Republic of the Philippines
SUPREME COURT
Manila

EN BANC

G.R. No. L-19576             April 29, 1966

REPUBLIC OF THE PHILIPPINES, plaintiff-appellant,
vs.
MACONDRAY and CO., defendant-appellee.

First Assistant Solicitor General E. Umali and Solicitor F. V. Sian, for plaintiff-appellant.
Paredes, Poblador, Cruz and Nazareno, for defendant-appellee.

DIZON, J.:

This is an appeal taken by the Republic of the Philippines from the order of the Court of First Instance of Manila in Civil Case No. 49159 dismissing its complaint against Macondray & Co., Inc. on the ground that the cause of action was barred by the Statute of Limitations.

On September 6, 1961, appellant filed a complaint with the Municipal Court of Manila to collect from appellee the administrative fine — amounting to the sum of
P500.00 — imposed upon the latter, as agent of the vessel SS "Titania", by the Bureau of Immigration, for an alleged violation committed on June 11, 1955 of the provisions of Section 44 of the Philippine Immigration Act of 1940, as amended. The violation consisted in the failure of the master of agents of the SS "Titania" to include in the passenger manifest the name of an alien stowaway and to prevent his landing in the Philippines when the vessel arrived in Manila on the date aforesaid.

Appellee filed a motion to dismiss on the ground of prescription, citing the provisions of Section 44(f) of the Philippine Immigration Act of 1940, as amended, which provides that —

No action or proceeding for the enforcement of any fine for any violation of the provisions of this section shall be instituted more than five years after the violation is committed.

The Municipal Court dismissed the case. On appeal, the Court of First Instance of Manila where appellee reiterated its motion to dismiss, issued the appealed order. Hence the present appeal.

It is not disputed that the violation of the provisions of Section 44 of the Immigration Act for which the fine was imposed was committed on June 11, 1955. The record disclosed that on April 11, 1960, or exactly two months before the expiration of the five-year prescriptive period, the office of the Solicitor General made a written demand upon appellee for the payment, within ten days, of the fine of P550.00 imposed upon it by the Commissioner of Immigration, otherwise the proper action would be filed in court. Appellee, through counsel, replied thereto on April 19 of the same year bringing to the attention of the Solicitor General the fact that the order imposing the fine aforesaid had been appealed to the Secretary of Justice the day before and making an express request that action on the matter be held in abeyance until after said official shall have finally decided the appeal.

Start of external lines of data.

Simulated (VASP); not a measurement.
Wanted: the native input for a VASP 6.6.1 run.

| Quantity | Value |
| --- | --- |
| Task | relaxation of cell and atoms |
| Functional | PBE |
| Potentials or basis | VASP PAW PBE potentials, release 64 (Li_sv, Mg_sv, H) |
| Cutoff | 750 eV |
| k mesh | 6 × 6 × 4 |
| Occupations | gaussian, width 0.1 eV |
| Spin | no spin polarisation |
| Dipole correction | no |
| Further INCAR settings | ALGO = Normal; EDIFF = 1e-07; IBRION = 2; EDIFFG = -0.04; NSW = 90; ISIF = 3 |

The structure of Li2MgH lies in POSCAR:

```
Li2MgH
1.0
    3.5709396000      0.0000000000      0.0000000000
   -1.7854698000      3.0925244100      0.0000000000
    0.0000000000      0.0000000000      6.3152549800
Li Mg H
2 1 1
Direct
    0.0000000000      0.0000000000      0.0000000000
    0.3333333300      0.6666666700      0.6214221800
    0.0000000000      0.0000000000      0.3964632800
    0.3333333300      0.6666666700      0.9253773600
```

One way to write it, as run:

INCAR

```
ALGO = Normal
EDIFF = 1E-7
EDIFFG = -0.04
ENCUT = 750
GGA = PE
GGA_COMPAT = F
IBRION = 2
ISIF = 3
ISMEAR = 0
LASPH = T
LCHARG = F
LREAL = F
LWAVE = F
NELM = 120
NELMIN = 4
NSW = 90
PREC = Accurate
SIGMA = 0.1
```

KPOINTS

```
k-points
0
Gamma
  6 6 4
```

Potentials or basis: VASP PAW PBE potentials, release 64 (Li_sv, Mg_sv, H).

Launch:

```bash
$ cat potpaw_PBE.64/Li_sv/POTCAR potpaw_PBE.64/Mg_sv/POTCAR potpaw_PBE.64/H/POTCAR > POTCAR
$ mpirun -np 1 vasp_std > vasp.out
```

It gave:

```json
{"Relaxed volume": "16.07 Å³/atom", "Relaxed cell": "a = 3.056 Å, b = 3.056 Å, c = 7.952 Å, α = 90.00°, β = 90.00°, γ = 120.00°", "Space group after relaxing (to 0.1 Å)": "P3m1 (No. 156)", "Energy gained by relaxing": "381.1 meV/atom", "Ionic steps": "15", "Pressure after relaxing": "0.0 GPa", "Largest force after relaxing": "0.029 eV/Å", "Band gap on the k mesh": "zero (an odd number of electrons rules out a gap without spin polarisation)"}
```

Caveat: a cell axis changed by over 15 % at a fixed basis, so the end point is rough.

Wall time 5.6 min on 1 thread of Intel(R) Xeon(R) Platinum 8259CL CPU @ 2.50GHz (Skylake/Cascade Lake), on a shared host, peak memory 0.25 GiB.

It is thus crystal clear that if no action was filed in court within the prescriptive period for the collection of the fine in question, the inaction was due entirely to appellee's express request. The latter, therefore, is in estoppel and should not be permitted to rely upon the defense of the statute of limitations. (Collector of Internal Revenue vs. Suyoc Consolidated, etc., G.R. No. L-11527, November 25, 1958, citing Newport Company vs. U.S. [DC-WIS], 35 F. Supp. 588.)

However, appellee claims that the doctrine of estoppel should not be applied to it because its request was never granted by the office of the Solicitor General. This is not exactly correct. While it is true that there was no express or written grant of the request, there is no question that the office of the Solicitor General impliedly granted appellee's request, and it was only after the lapse of a reasonable time that it took the matter to court because of appellee's failure to give advice as to the result of its appeal to the Department of Justice.1äwphï1.ñët

Appellee contends further that because appellant's complaint contains no allegation concerning the suspension of the running of the prescriptive period, it may not be allowed to present any evidence to establish that fact. This contention is without merit. Appellee raised the question of prescription of the action in its motion to dismiss. In the answer thereto filed by appellant, the latter alleged all the facts that would justify the presentation of the evidence which appellee claims may not be allowed and admitted under the allegations of the complaint. (Record on Appeal, pp. 25-31.) Appellant's reply. (Record on Appeal, p. 31) did not deny the facts aforesaid but only claimed that "the case cited by the plaintiff in support of its argument is not applicable to the case at bar." In view of this, We believe that the motion to dismiss should have been resolved by the lower court only after taking into account the aforesaid allegations made in appellant's answer to the motion to dismiss or only after receiving evidence in connection therewith.

Wherefore, the order of dismissal appealed from is set aside and the case is hereby remanded to the lower court for further proceedings.

Bengzon, C.J., Bautista Angelo, Concepcion, Reyes, J.B.L., Barrera, Regala, Makalintal, Bengzon, J.P., Zaldivar and Sanchez, JJ., concur.